Computing is one of the least diverse science, technology, engineering, and mathematics (STEM) fields, with an under-representation of women and minorities, including African Americans and Hispanics. Leveraging this largely untapped talent pool will help address our nation’s growing demand for data scientists. Computational approaches for extracting insights from big data require the creativity, innovation, and collaboration of a diverse workforce.
As part of its efforts to train the next generation of computational and computer scientists, this past summer, the Computational Science Initiative (CSI) at the U.S. Department of Energy’s (DOE) Brookhaven National Laboratory hosted a diverse group of high school, undergraduate, and graduate students. This group included students from Jackson State University and Lincoln University, both historically black colleges and universities. The Lincoln University students were supported through the National Science Foundation’s Louis Stokes Alliances for Minority Participation program, which provides research and other academic opportunities for minority students to advance in STEM. Two of the students are recipients of prestigious fellowship programs: the Graduate Education for Minorities (GEM) Fellowship, through which qualified students from underrepresented minorities receive funding to pursue STEM graduate education; and the DOE Computational Science Graduate Fellowship (CSGF), which supports doctoral research using mathematics and computers to solve problems in many scientific fields of study, including astrophysics, environmental science, and nuclear engineering.

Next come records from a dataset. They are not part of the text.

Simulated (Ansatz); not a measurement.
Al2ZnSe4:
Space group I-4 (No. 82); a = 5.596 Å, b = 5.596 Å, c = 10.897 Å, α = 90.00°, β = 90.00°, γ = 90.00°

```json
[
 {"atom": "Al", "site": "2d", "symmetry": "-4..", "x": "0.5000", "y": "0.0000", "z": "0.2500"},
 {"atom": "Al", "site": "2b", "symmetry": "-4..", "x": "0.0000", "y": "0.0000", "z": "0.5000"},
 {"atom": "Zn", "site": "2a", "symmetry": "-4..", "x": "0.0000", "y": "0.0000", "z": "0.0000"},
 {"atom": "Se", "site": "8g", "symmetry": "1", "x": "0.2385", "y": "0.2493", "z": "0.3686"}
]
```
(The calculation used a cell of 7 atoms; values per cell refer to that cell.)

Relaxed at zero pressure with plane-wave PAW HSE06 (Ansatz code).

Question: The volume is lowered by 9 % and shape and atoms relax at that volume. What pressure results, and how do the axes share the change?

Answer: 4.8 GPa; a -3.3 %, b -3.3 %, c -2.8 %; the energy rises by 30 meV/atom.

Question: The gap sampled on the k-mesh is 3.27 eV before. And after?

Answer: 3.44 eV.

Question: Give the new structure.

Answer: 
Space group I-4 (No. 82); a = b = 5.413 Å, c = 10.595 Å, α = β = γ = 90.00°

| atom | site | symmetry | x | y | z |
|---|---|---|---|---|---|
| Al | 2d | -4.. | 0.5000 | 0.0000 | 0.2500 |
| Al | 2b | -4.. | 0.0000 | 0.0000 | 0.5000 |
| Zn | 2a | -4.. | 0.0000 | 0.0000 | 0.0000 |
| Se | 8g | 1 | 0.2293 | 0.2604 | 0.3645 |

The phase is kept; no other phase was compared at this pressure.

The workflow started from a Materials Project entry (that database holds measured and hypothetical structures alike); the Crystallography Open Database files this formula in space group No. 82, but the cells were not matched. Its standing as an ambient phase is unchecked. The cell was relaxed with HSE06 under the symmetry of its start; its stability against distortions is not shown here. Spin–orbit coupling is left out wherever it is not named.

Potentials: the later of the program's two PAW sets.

To address challenges in science, we need to bring together the best minds available,” said CSI Director Kerstin Kleese van Dam. “Great talents are rare but can be found among all groups, so we reach out to the broadest talent pools in search of our top researchers at every education level and career stage. In return, we offer them the opportunity to work on some of the most exciting problems with experts who are pushing the state of the art in computer science and applied mathematics.”
Pursuing diverse research topics
The students’ research spanned many areas, including visualization and machine learning techniques for big data analysis, modeling and simulation applications, and automated approaches to data validation and verification.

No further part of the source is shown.